And so, by clear implication, suggesting that this disaster IS different becomes somehow unpatriotic, wimpy, or, perish the thought, unAustralian.
Except we know that this fire disaster is unprecedented, and no amount of spin can hide it.
We know it because holiday makers along the New South Wales and Victorian coast used to spend New Year’s Eve partying on beaches, not cowering on them to escape raging infernos. We know it because we’ve never experienced this choking air and this constant dread for this long, or at this scale.
We know it because we have not experienced fires this fierce over this vast an area. We know it because we haven’t experienced the worst air quality in the world before, or this constant ominous orange sun.

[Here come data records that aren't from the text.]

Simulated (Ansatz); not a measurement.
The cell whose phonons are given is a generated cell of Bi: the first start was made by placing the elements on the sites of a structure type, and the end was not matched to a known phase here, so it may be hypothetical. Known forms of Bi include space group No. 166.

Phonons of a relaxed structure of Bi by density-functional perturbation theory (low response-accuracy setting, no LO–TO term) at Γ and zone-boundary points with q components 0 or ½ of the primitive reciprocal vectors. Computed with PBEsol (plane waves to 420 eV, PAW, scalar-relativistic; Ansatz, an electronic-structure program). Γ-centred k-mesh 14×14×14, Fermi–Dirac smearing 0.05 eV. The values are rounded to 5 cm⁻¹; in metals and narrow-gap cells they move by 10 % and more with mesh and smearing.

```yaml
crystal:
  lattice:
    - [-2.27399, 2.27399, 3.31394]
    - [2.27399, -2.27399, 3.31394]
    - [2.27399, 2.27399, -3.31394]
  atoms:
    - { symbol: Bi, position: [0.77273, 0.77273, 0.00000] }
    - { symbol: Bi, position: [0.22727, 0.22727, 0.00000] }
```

We know it from our lived experience and, as Guardian Australia’s environment editor Adam Morton detailed in this piece before Christmas, we also know it because the NSW Rural Fire Service, and scientists, and the public servants responsible for our health, all say the scale and impact of these fires is unprecedented.
Yes, we’ve always had fires, but not like this, and everyone knows it, no matter how diligently some news organisations compile lists of blazes from the past.
And we also know why the prime minister would seek to present this catastrophe as bad, but also somehow as situation normal.
If he acknowledges the fact that it is abnormal he would need to concede that global heating is part of the cause of this unprecedented situation, and that would increase pressure for Australia to do something about it, by developing a credible climate policy, instead of just pretending that we have one.
So, despite the evidence all around us, the prime minister keeps recycling the spin.
“We won’t destroy the livelihoods of Australians in the process by adopting reckless targets that force up electricity prices, now coming down under our policies, or by turning our backs on traditional industries that are especially important in regional Australia, as proposed by Labor and the Greens,” his New Year’s message said.
But we’re wise to the talking points, the claims about “meeting and beating” our emission reduction targets through creative tricks of accounting, that the renewable energy investment of which the prime minister boasts won’t continue with current policies, and especially the false binary of climate action versus cost, because the costs of inaction are all too obvious.
We know Australia needs a credible policy to be a force for international action rather than an impediment, no matter how loudly Angus Taylor protests that we should be proud of our policies.
We don’t know whether the world will succeed in limiting the heating that is contributing to this fire crisis. But we do know for sure that what we are experiencing is not “situation normal”.
No amount of patriotic messaging about the “Aussie spirit” can cover the fact that we are not doing what we could be to make sure it doesn’t become “situation normal” in the future.